Rubies of the Reefs, Wrecks, and Rigs

Ruben Villarreal
Rubies of the Reefs, Wrecks, and Rigs

With summer approaching and fishermen's thoughts turning offshore, I hear many stories of how the big one of yesterday got away. What comes to my mind is what can we learn from these experiences? In this article I will cover some the basics for hooking and landing red snapper. I hope these will make your next trip more successful.

To make it really simple as regards tackle selection; I classify snapper in four basic size ranges. First are the smaller fish, up to about five pounders. Next comes the medium size, ranging up to about twelve pounds. Next are the sows of thirteen to twenty-four pounds. Next comes what I call super sows, twenty-five pounds and heavier. Even if the fish are running three to five pounds, we are never sure what size the next one might be. Proper tackle selection can help prevent another "one that got away" story. Fortunately, it doesn't matter if you have a 21-ft bay boat or 36-ft Contender; opportunities to catch fish in these ranges can come your way with careful planning.

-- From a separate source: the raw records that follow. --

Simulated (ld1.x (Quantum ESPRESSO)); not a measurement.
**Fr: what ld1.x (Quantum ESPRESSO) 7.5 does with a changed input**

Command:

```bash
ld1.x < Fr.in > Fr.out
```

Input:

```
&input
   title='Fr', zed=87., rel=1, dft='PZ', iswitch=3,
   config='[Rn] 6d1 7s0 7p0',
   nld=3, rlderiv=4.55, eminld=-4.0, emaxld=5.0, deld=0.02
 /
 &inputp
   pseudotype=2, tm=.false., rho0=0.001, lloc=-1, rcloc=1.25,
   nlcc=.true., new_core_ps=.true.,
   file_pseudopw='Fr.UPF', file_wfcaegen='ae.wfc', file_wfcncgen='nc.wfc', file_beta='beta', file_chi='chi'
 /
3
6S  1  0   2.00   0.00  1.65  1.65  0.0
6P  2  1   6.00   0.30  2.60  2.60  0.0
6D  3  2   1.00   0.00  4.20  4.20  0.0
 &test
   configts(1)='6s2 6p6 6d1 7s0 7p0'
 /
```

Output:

Tackle: Your tackle can be the problem that holds you back from catching bigger snapper. If you go out expecting to win a gun fight with a knife you are making a poor choice. Tackle up!

If you're after keepers and medium size red snapper, choose the right rods, reels, line, leader material, hooks and weights and lures. For this class I would go with a 6-6.5ft rod that's rated for 20-30lb monofilament. The reel I would choose would either be a star drag or smaller lever drag model that can deliver 16-20 pounds of drag and capable of holding 200 to 300 yards of at least 20-pound mono.
As for line, I would use 20 to 30lb mono or 40-50lb braid such as Power Pro, Stren Sonic or Sufix. I would use fluorocarbon or other premium leader material in the range of 40-60lb strength. I would choose a circle hook that matches your bait or lure and also matches your size of tackle.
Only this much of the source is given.